8 Spruce Street Rentals Reach Sky-High Rates

8 Spruce StreetWithin the next six to eight weeks, some of Manhattan’s most expensive apartment rentals will become available, as the Financial District penthouses of New York by Gehry are to be listed on the market. The three units are expected to cost renters $40,000-60,000 a month, a yearly price point that can be equated to a down payment on any luxury condominium in New York City.

Described as the tallest residential building in the Western Hemisphere, New York by Gehry, located at 8 Spruce Street, towers 850 feet above Lower Manhattan. Views from the building’s top floors encompass all three bridges, and go on to look out past Brooklyn all the way to the Atlantic Ocean. It addition to its height, the building stands out with its iconic, undulating façade, and a newly constructed elementary school that comprises its first five floors.

Currently, low-lying lofts in neighborhoods like Greenwich Village and Tribeca stream in the most residential traffic, and rental towers are few and far between. The only structures similar to New York by Gehry are Silver Towers, a pair of Hell's Kitchen high-rises which each stand 60 stories tall, making them the next tallest residential buildings in Manhattan.
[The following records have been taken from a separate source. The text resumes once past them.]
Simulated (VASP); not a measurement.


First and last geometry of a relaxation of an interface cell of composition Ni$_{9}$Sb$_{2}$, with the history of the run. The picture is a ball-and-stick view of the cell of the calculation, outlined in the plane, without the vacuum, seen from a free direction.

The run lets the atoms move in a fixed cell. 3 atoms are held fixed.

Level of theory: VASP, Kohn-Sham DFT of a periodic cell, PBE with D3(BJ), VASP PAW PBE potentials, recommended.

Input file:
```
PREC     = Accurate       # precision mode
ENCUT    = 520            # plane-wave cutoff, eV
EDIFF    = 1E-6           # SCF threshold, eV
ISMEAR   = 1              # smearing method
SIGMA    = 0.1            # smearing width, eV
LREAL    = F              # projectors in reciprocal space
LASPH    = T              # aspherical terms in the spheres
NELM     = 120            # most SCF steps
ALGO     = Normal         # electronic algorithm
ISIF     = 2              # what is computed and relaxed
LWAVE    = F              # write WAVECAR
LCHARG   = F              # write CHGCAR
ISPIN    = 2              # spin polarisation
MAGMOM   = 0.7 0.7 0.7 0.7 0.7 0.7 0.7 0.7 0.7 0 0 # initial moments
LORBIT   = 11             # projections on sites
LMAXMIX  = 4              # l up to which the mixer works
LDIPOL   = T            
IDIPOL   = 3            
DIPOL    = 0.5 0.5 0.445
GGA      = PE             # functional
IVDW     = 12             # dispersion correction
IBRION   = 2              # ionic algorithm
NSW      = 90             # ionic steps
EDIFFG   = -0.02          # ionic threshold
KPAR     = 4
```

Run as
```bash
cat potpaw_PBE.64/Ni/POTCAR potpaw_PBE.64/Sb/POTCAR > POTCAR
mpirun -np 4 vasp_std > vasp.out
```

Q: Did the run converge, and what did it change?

Initially, the top floors of New York by Gehry were going to be put up for sale, but with scarce rental inventory throughout Manhattan, project owners decided to make the three units rentals. With such a high monthly cost, the apartments are ideal for those that can afford to buy property, but choose to rent instead. 50% of the tenants above the 52nd floor at New York by Gehry earn more than $500,000 a year, and 20% make at least seven figures. This category of renters can be attributed to the city's influx of wealthy international and transient individuals that tend to be single, and appreciate the amenities and common areas of rental buildings. Although there is a current preference for ultra-luxury rentals within the housing market, condos are steadily making a comeback; it will be interesting to see how these units perform once they are officially listed.